The company still has to report earnings as though it was a public company because of its ratings and because of its public debt. The company has shown that over the last twelve months, the company’s adjusted EBITDA was $1.55 billion.

Net sales for Q1-2008 were $1.405 billion, up from $1.361 Billion in Q1-2007 and down from $1,539 billion in Q4-2007. Unfortunately, the company is still posting an operating loss of $152 million for the quarter, compared to $654 million in operating losses in Q1-2007 and $595 million in Q4-2007. The net loss after items for this last quarter was $245 million, also down from a loss of $539 million in Q1-2007 and down from a loss of $525 million in Q4-2007.

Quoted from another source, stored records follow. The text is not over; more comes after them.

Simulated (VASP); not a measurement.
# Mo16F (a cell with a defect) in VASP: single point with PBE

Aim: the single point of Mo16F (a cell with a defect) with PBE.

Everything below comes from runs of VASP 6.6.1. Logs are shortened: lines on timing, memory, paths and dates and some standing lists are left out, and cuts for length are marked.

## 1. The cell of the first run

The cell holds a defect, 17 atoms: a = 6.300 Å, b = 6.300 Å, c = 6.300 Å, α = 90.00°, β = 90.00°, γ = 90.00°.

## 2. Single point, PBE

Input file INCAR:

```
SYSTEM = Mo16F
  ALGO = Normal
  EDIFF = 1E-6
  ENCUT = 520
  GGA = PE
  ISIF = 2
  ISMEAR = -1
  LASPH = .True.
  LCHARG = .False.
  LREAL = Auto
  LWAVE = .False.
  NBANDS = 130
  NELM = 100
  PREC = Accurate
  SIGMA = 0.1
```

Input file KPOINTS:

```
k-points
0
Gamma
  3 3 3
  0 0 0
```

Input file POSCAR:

Its cash and total short term investments were $1.25 billion on March 28, 2008, compared to $751 million at the fourth quarter ending December 31, 2007; and its accounts receivable were $680 million and inventory was $732 million. But here is where things get tricky. Its long-term debt is $over $9.3 billion alone. Of the company’s total asset base of $15.197 billion, more than $5.3 billion is goodwill and more than $3.6 billion was listed as intangible assets.

If you go back to the BloggingBuyouts article, “Why private equity firms avoid technology companies,” you’ll see that being a highly leveraged technology company that requires high capital expenditures isn’t always the greatest place to be be. Unfortunately for all the private equity partnersm the company can’t live on EBITDA alone and many believe that Freescale will need more capital and thus more leverage.

The original private equity deal was put at $17.6 billion for an enterprise value. So far that isn’t turning out too great. Who knows, maybe a re-IPO of Freescale isn’t too far off.